Model Development Strategies for Time Series Forecasting
In this presentation, Jun Kim talks about leading a team of data scientists at American Express to create time series models to predict future financial trends. He focuses more on the practical application of model development rather than actual model theory.
Time Series Background
Time series are a sequence of data points that are spaced equidistant from one another and are represented chronologically over time. Just as in other machine learning models, the original dataset is broken into a training dataset and a testing dataset to be able to measure the margin of error within a models’ predictions. One distinct difference is that this is not randomized and this test-train split will occur at a specific date in time.
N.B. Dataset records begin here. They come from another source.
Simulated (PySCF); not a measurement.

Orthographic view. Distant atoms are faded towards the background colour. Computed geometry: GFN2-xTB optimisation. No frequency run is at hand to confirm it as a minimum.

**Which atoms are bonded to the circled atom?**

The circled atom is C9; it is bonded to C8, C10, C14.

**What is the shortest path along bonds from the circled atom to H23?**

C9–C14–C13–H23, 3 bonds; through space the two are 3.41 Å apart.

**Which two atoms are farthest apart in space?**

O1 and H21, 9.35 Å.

“Time series allow you communicate complex scenarios to senior leadership who do not know anything about machine learning or the statistics behind a model.”
Jun speaks specifically about how to implement time series in the financial realm relating to client services. As he describes, this can combine metrics that are reported at the daily level by different products and different clients. Normally, this would quickly generate a large, overwhelming amount of data which may be difficult to isolate trends for analysis and predictions. Time series aid in categorizing data in a way that forecasting models can accurately predict future trends and lend the ability to create visualizations that are easily understood.
Time series can be thought of operating on your typical X and Y axis, with the X axis representing your independent variable (“the cause”) and the Y axis representing the dependent variable (“the effect”). The complexity behind time series stems from the fact that you are trying to predict “the effects” when you do not necessarily know how “the causes” are defined. This concept of working with future data can quickly lead to large margin of errors if constraints are no correctly applied to the model features and variables.
One example of how time series predictions can differ can be compared between a Multiple Forecasting model (figure A below) and a Lagged Variable model (figure B below). Proper time series use a lagged variable approach where a regression equation is used to predict dependent variables based on historical and current values. This allows for variables to capture more recent information, yearly seasonality, and averages over different time periods. Multiple Forecasting on the other hand is an aggregation of predictions based off of other predictions. This can spiral quickly in to a large margin of error as each deviation from absolute truth grows exponentially with each iterative prediction. This is a good, simple example of how aggregating all variables to generate a single prediction is more logical and accurate than a series of smaller predictions.
Jun speaks to two different time series models that he and team tested. The first, the SARIMAX model, was utilized due to its’ ability to capture trends, seasonality, and exogenous variables. This model benefits in its flexibility to operate using data at different levels of granularity (daily, weekly, monthly) as well as being able to more meticulously feature engineer data prior to model runs. The second model used is the Prophet Model which is a time series model developed by Facebook and has been open source since 2017. This model offers daily forecasting that can easily take holiday effects and seasonality into account while remaining very fast and accurate. However, if there are too many segments to process or there is not clear trend or seasonality this model may not compensate well.
Perhaps the biggest benefit that time series possess, and which Jun heavily emphasizes, is the ability to visualize the results easily. Both Power BI and Tableau are powerful tools that can take the results from time series predictions and visualize in a manner that the layman can understand. This allows for complicated scenarios to be shown to upper management without the need for an in depth, behind the scenes explanation. Instead, it allows for the focus to remain on the results and what actions are to be taken from them. Additionally, the tools mentioned are interactive. As questions can, and will , arise when presenting results, these visualizations become dynamic and allow the user to target specific sections or features to draw out hidden truths within the results.
While the tools mentioned are incredibly powerful, it is the structure and build of a time series that allows for such manipulation to be possible. Succinct visualizations and the ability to condense complex topics allow for Jun and his team at American Express to continue to utilize time series to their full potential.